It is important to note that sexual union is ordained by God and thus deemed as good. This includes all the constituents that make this union possible including sexual desire. However, like all human desire, sexual desire must be directed into appropriate channels and expressions. St. Maximus the Confessor told us: “Scripture does not forbid anything which God has given to us for our use; but condemns immoderation and thoughtless behavior. For instance is not forbidden to eat or beget children … but it does forbid us to fornicate … ” (Philokalia II).
And of course, because there are scriptures that say homosexuality is bad, then we must of course take those scriptures at face value. Oh yeah, and only a man and a woman can have children, so there.
After reading the article, I thought I knew what the response would have to be. It would be to ask what Orthodoxy’s position on non-procreative sex was, whether Orthodoxy believes that those who are infertile can or should marry, etc., (Because quite frankly, when people say marriage should be between a man and a woman because that’s how to make babies, but then they say that all other non-procreative sexual avenues are ok…for a heterosexually married couple…then I think the latter position undercuts their former.)
Nevertheless, before commenting in response, I read the second article the friend had linked to me, which was the transcript to a podcast addressing radical monogamy. And there was that word again….radical.
Overall, this second post seemed to emphasize more the importance of fidelity more than heterosexuality — as its title even alludes. It’s radical *monogamy*, not radical *heterosexuality*. And so I felt, as I started reading this, that the post could easily apply to radically monogamous homosexual relationships as well.
What I read, however, was something that I hadn’t read before. Whereas before, just from reading Paul’s comments, I got the sense that celibacy was really the ideal and marriage was a good compromise to avoid sinning, here I saw a picture painted of marriage as being a living symbol and homage to various other relationships as played out in scripture and Christian tradition.
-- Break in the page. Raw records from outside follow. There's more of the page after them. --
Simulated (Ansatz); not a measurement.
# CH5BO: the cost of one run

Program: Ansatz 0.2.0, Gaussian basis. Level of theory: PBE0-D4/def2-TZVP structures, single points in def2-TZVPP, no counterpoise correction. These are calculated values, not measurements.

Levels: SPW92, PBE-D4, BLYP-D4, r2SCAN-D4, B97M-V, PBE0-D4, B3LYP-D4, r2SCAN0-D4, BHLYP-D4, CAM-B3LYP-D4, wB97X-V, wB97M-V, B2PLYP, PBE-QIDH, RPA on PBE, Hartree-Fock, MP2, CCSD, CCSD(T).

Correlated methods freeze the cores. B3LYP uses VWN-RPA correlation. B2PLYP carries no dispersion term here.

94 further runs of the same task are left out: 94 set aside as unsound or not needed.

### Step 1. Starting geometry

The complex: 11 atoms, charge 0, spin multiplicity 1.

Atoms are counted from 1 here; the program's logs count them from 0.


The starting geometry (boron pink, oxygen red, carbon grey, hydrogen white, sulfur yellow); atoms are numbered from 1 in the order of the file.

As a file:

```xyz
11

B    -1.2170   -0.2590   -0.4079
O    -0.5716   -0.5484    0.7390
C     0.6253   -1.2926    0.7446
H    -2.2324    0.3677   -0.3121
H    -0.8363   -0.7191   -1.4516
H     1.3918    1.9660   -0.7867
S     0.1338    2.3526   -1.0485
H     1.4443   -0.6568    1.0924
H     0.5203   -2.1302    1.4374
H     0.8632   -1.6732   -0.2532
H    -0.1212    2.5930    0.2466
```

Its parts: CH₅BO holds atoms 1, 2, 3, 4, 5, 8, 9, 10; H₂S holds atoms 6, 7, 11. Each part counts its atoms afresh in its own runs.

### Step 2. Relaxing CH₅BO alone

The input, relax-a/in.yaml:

The claim is that this mirroring and patterning of the love that God has for His creation – the absolutely, unqualified fidelity of God to His creation. It is Yahweh to Israel, His people chosen and beloved; Christ and the Church; and ultimately God through Christ and the Holy Spirit for the whole of humanity and indeed the whole of creation, which is made to be the one bride of God who is likened metaphorically to a husband.
Really, you should definitely read that post for more of the examples. Parts from Isaiah, Jeremiah, the basic story of Hosea (of which I was previously made well aware during a long bus-ride when the guy sitting next to me decided to regale me tales of prostitution, both in the modern and ancient worlds…but that’s a story for another post). But here’s a major takeaway:
And if a Christian, who is baptized and sealed, is not called to a conjugal married life, then that man or that woman is called to celibacy. That would be the classical Christian tradition. Virginity and celibacy, that is the fidelity to the one God and Savior Jesus Christ. So there is only two ways for human beings to be completely and totally and perfectly faithful to God in their human relationships. And it’s to be certainly faithful to their friends, faithful to their country, and faithful to all of their relationships with people.
But the only structural way, which would involve sexual activity, that human beings can be faithful to God is either by being a celibate virgin or by being in a fully, completely, totally committed conjugal relation of one man and one woman forever. That is the original Christian teaching. That is the strict Christian teaching.
The picture painted provides further illumination about what I had quoted from Paul’s epistle to the Corinthians in my last post: Paul had spoken of celibate men and women as being able to focus on God…but the Orthodox picture here is that since radical monogamy replicates so many aspects of God’s relationship to humanity, this is a way to be faithful to God.
The hardcore, radical, uncompromising stance continued as the article went to discuss whether remarriage or marriage after the death of a spouse is acceptable. Simple answer: it is still not the ideal (and that’s the other neat thing…sin in Orthodoxy is about missing the ideal). It may be economical, but as I discovered a long time ago…unlike in Mormonism, where expedience is a good thing, for most people, expedience is a diversion from the ideal. Similarly, in this article, the expansion of economias was viewed negatively.
The Hardcore Conclusion
If I had to make conclusions about which traditions are more likely to change over time on the gay marriage or gay relationships issues, I would have to say that Orthodoxy seems like it will stand perfectly still for a lot longer than the other traditions. It just seems to me that in contrast to the other traditions, it seems to have enough in place to avoid the pressures that the other traditions will face. Since celibacy is institutionally accepted and valid, the fact that people can be called to celibacy is no big deal. However, even without that, the relationship of marriage to various traditional ideas and scriptures means that it’s not really plausible to propose of marriage outside of the one man-one woman archetype. (I mean, I still feel that radical monogamy is something that *could* certainly be pushed even for gay folks…I simply don’t get that the conclusion behind God’s relationship with Israel, God’s relationship to creation, the relationship between Christ and church…I don’t see it as being essentially male-female. Nevertheless I understand that for folks who care about how things have been traditionally stated, there’s not a way to go around that as such, everything is stated with the presumption that one man – one woman is the only way things can be.)
My thoughts remain similarly: respect. But at a distance.